Stemming and stopwords support with FULLTEXT index

Does MemSQL support stemming and stopwords with FULLTEXT index out of the box? The MATCH documentation mentions stopwords and one of your blog posts mentions stemming.

If yes, which languages are supported and how does MemSQL determinate which language been used?

Otherwise, I’ll just stick to a application-side solution.

Great question. Regarding stopwords, we do have a list of stopwords that we use. The list is hardcoded. We do need to document them though, which I will make sure gets done. Stemming is something we decided not to implement for the moment but something we are considering for the future. We currently only support English.

@rick thanks for the clarification.

I’ll go on with an application-side solution. This will probably also give us better control.

Perhaps the hardcoded stopwords should be optional in a future release? It might conflict with other languages? E.g. the English word have (probably a stopword?) means garden in Danish.

Any chances a future version will support both wildcard and logic (AND, OR etc.) together?

In Scandinavian languages we have many compound words like “underkjole” so a search query in our case could look like “hvid AND *kjole” (white underdress - similiar to “white AND *dress”).

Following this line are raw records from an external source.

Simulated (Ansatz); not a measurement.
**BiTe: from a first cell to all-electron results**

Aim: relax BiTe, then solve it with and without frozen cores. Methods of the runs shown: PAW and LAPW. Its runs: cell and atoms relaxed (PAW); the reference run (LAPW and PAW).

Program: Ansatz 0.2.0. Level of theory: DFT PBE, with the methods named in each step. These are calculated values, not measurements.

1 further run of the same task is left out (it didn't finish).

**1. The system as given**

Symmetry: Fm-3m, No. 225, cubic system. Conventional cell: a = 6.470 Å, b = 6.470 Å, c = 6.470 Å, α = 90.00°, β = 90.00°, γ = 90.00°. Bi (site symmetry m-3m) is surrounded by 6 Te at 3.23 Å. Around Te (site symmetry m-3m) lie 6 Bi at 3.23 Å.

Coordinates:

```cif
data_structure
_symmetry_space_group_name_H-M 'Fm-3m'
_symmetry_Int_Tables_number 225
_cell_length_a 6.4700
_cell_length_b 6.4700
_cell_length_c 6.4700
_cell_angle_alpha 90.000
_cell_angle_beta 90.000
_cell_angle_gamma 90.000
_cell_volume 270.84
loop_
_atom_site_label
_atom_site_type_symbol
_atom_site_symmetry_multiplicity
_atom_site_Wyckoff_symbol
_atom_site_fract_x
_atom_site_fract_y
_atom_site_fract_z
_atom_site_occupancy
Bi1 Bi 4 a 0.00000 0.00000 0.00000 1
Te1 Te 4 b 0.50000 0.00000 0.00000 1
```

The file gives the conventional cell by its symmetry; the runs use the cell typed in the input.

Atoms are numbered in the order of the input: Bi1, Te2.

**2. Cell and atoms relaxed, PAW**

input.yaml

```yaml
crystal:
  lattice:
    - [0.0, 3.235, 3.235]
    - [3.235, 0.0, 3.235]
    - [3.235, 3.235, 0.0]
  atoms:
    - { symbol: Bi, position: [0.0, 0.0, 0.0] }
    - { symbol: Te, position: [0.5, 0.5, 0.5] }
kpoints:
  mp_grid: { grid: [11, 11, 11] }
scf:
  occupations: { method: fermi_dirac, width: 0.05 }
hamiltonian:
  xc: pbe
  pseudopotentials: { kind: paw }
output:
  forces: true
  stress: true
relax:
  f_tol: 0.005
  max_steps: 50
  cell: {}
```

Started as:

Also, a way to escape operators would be useful. E.g. “and” means “duck” in Danish. Even through the operator has to be uppercase per documentation, no results are returned when using lowercase, but a LIKE or equals operator does.

Sounds like the issues are because you are trying to use this on non-english languages. We only support English right now. Once we support other languages there would be a different set of stop words for each language (and other behavioral differences).

We do support wildcard and boolean logic operators. Also, I am not sure what you mean by “a way to escape operators”. It sounds like you are trying to do something specific and it isn’t working. If you send me a description of what you are trying to do and the query, and the results we can see if there is a way to make it work.

Rick

Indeed, we’re using non-English languages.

I’ll get back to you tomorrow with an example of wildcard and logic limitations and an example illustrating the drawbacks by not having a way to escape operators.

We’re still hitting some edge cases primarily because of non-English languages.

Any plans to make English stopwords optional, @rick?

Also, a public list of your hardcoded stopwords would be really helpful. Then we might be able to implement some workarounds until further.

The forced stopwords also gives some troubles for English searches. When we have a user searching for e.g. “games for kids” we transform this into “games* AND for* AND kids*” to ensure all terms is present. Because for is a stopword and we performs a boolean expression no results are returned.

This is just an example to argue for why it is useful to have optional stopwords.

I received this list from their support team in March. I agree that perhaps they could create a system table with the stopwords in it so someone could update or delete some of them. We have some industry terms that occur so often, they do nothing to enrich the search and probably lengthen the index.

“a”, “an”, “and”, “are”, “as”, “at”, “be”, “but”, “by”,

“for”, “if”, “in”, “into”, “is”, “it”,

“no”, “not”, “of”, “on”, “or”, “such”,

“that”, “the”, “their”, “then”, “there”, “these”,

“they”, “this”, “to”, “was”, “will”, “with”

2 Likes

Thanks for the feedback. We will consider better support for non-english in our next release.

Rick
MemSQL VP Product Management

1 Like

Thanks @rick, I really appreciate your consideration for next release a lot!

Let me know if you need more examples/cases when you discusses this internally. I’ll happy to collaborate.